And now, a very important note for those of you who are even younger than me: The massive bear market is an incredible stroke of luck for you.
(I didn't realize this back in 2000, and I paid the price. Don't make the same mistake I did.)
When you're young you don't need immediate profit from your investments. You have many years to sit on them. You want to buy low and sell high. When's the best time to buy low? When the market is crashing!
So now, more than ever, is the time to save, save, save. Earn money and invest it. Live cheaply and save. Buy stocks with a portion of your savings. Buy them while everyone else is selling them, and take time now and then to bless the universe for giving you a 25% (and counting!) drop in the S&P500 over the last year. No matter whether stocks are overvalued or undervalued, buying them at a 25% discount from what they used to be is a good thing.
Of course, those of us who already have some stocks have a mixed blessing: The portfolio value is collapsing, but there's also a chance to buy more at fire-sale prices. And those who happen to be baby boomers are totally screwed, because they have to retire tomorrow and their savings -- even if they happened to have had any -- are rapidly vanishing at precisely the wrong moment. So stock market crashes aren't all wine and roses for everyone. But, if you happen to be in your twenties, they're good news.

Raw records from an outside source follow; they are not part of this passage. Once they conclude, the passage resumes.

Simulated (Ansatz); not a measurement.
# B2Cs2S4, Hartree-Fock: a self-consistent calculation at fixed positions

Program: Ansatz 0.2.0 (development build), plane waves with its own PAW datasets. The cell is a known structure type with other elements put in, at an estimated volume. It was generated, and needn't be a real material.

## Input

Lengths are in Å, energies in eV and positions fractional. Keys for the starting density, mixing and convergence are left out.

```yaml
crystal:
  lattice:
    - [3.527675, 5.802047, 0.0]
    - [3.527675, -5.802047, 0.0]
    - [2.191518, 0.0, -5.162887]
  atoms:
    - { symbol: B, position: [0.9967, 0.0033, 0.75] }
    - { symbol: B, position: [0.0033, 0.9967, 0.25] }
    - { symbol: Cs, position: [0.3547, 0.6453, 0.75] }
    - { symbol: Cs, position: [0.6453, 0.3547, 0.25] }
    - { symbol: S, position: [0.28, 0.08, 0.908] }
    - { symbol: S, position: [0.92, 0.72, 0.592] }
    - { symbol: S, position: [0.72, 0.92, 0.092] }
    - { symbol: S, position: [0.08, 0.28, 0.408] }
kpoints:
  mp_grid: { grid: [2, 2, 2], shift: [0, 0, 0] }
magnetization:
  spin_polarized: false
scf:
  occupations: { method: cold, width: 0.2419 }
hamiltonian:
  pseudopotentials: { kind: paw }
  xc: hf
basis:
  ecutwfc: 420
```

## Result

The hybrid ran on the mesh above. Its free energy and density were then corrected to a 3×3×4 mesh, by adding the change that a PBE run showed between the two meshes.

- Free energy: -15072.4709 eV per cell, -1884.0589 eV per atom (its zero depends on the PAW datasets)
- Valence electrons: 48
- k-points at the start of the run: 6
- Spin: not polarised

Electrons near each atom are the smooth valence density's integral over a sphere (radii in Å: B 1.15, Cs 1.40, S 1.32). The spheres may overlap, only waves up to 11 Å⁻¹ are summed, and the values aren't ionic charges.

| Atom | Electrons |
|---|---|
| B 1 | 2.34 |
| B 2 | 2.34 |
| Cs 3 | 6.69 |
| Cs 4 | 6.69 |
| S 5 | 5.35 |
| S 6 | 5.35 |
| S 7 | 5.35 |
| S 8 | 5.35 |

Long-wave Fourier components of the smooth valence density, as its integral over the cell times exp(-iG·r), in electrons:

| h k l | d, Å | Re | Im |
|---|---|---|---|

(For more details I recommend Bernstein's The Four Pillars of Investing. Sadly, it's clear to me now that every year that I didn't know about this book was costing me money.)
See if your dividend-paying stock provides a DRIP. That helps out too with the whole autopilot investing.
May I sugest a link that popped up just a moment ago? http://news.ycombinator.com/item?id=307838
Or if you want it direct, use: http://marshallbrain.com/million.htm
Very nice, down to earth advice, from the founder of HowStuffWorks.
Edit: Just found the edit link. Fixed the comment.